The country’s peak pensions fund is reportedly demanding Toys R Us make a £9 million payment into its UK pensions scheme in order for its restructuring scheme to be approved.
According to Sky News, the Pension Protection Fund (PPF) and the scheme’s trustees want the sum to be agreed within the next 24 hours and the outcome could potentially determine Toys R Us’ future in the UK.
The sum reportedly equates to four years of employers’ contributions, as well as related levy payments.
A deadline for a vote on a company voluntary arrangement (CVA) is approaching, and as revealed last week, Toys R Us’ plans to restructure its UK business could face decisive opposition from the Pension Protection Fund (PPF).
It comes as the pension trustees recently drafted PwC to advise them on the toy retailer’s proposed CVA, which involves closing 26 of its 100 UK stores and making around 500 members of staff redundant.
In order for the restructuring proposals to go ahead, the CVA will need the approval of a 75 per cent majority of creditors.

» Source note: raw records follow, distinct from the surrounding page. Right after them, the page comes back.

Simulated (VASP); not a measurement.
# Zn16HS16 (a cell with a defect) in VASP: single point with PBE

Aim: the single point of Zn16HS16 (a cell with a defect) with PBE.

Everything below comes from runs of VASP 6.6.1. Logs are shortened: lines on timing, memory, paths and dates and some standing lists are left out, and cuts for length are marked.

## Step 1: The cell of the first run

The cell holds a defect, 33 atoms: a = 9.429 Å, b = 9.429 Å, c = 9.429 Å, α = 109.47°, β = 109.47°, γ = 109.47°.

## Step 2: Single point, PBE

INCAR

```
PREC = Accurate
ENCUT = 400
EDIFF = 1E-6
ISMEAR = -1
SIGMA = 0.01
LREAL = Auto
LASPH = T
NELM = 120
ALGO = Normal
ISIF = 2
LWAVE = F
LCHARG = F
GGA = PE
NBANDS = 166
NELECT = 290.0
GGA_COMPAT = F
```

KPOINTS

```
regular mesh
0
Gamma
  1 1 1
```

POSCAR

The PPF holds around 20 per cent of the creditors’ votes eligible to be cast in the CVA, which means it could carry a decisive vote.
The PPF has not officially confirmed how they would vote on the restructure proposal.
The proposed CVA comes after Toys R Us’ US division filed for Chapter 11 bankruptcy in September, having amassed £3.6 billion in debt.
Toys R Us UK is also thought to have made losses in seven out of the last eight years.